Selecting Container for "Top 20" Application

J

Jorgen Grahn

for(..300K items..)
{
get(item);
pq.push(item);
if (pq.size() > 20)
pq.pop()
}


The priority queue always has the "highest"* value available for
immediate removal. Let's say there are 20 items in the priority
queue, stuff a new item in, and then you have 21, with the "highest"
one of those immediately removable. Since we only want the top 20,
just pull that extra one off and discard it.

Ah, of course! I was mentally placing the elements in the wrong
order, so that pop() would prematurely remove a candidate for the
top-20 list rather than an obvious non-candidate.

You're right, this is the obvious way to do it.

And perhaps I should be more used to dealing with priority queues.
I *do* know what it is, but I couldn't apply it correctly to this
problem.

/Jorgen
 
J

James Kanze

I am looking for an STL container that will efficiently handle a "Top
20" list. Specifically, I have >300,000 data records that I must scan
to find and store the highest 20 values.
None of the available STL containers seems well suited for this
application. For example:
- array, even though fixed in size, seems cumbersome to use: no delete
or erase function is available; insertion at some point is difficult;
etc. Replacement of the "end value" and sorting might work, but it's
tedious and slow...
- vector, while having insert & erase functions, incurs repeated size
expansion (expensive!) and truncation to maintain a fixed size.
Appending a new value if it's greater than the 20th element, followed by
sorting and truncation might be less work, but it might be very slow to
execute.
- queue/deque, set, and stack seem inappropriate for this application,
and the others (map, list, etc.) are completely unusable here.
Am I missing something? Is/are there reasonably efficient ways to
use array or vector that are appropriate? TIA

The most obvious solution is std::vector, but keeping a maximum
of 20 elements in it, and using std::push_heap and std::pop_heap
to manage it. All of the algorithms you need are already
present in the standard library.
 
L

Luca Risolia

Sebastian said:
Finding top-elements via heap-extract: m*O(log n)

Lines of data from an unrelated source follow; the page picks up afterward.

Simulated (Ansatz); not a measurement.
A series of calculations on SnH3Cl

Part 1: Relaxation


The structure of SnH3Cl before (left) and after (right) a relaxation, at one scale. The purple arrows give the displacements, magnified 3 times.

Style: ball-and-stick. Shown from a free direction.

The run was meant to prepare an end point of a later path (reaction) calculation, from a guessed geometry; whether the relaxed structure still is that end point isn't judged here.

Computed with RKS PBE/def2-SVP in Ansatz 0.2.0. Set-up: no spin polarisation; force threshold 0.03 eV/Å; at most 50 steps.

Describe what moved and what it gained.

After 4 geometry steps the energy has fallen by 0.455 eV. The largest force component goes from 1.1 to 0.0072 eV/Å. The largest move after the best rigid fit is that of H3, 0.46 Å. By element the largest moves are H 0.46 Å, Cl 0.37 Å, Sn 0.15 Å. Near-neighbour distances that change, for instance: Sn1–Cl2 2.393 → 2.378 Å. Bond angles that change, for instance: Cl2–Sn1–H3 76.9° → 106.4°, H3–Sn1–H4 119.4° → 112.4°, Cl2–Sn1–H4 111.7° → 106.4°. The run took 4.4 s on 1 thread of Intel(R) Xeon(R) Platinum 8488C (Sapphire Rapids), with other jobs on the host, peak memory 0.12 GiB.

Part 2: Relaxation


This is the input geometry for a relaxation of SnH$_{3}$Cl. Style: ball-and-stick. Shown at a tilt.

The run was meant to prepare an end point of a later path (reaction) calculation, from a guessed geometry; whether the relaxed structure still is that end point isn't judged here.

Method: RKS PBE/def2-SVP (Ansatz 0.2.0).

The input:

So a heap can be the better choice. It would be interesting to measure,
if this is true with n=300k and m=20.

Oh right, std::vector and std::make/push/pop_heap() might be a better choice,
but probably std::priority_queue is not ideal for the user needs, as it would
require to remove the elements from the container each time to get the "top
20" list.
 
J

Jorgen Grahn

Oh right, std::vector and std::make/push/pop_heap() might be a better choice,
but probably std::priority_queue is not ideal for the user needs, as it would
require to remove the elements from the container each time to get the "top
20" list.

Not /each/ time. Most elements can be discarded immediately without
inserting them, unless the input is already sorted.

/Jorgen
 
S

Sebastian Pfützner

The most obvious solution is std::vector, but keeping a maximum
of 20 elements in it, and using std::push_heap and std::pop_heap
to manage it. All of the algorithms you need are already
present in the standard library.

This also has the advantage that you don't need to remove the
top-elements from the vector as with the priority_queue. std::pop_heap
just swaps the top_element into the back. Do this 20 times and you have
your top-elements in [last - 20, last). You can simply reinert those
elements back into the heap. You also follow the same procedure when you
need to change the value of elements. (pop, change back element, push).
 
S

Sebastian Pfützner

The most obvious solution is std::vector, but keeping a maximum
of 20 elements in it, and using std::push_heap and std::pop_heap
to manage it. All of the algorithms you need are already
present in the standard library.

This also has the advantage that you don't need to remove the
top-elements from the vector as with the priority_queue. std::pop_heap
just swaps the top_element into the back. Do this 20 times and you have
your top-elements in [last - 20, last). You can simply reinert those
elements back into the heap. You also follow the same procedure when you
need to change the value of elements. (pop, change back element, push).

To clarify: I would store all elements in this vector and keep the
heap-sort-order in sync. This has the advantage that it is still
efficient if the top-elements are computed more than once after elements
are added/removed/changed. James' proposal does not have this property,
because the heap hast to be rebuild every time by iterating over all
elements even if only some elements changed.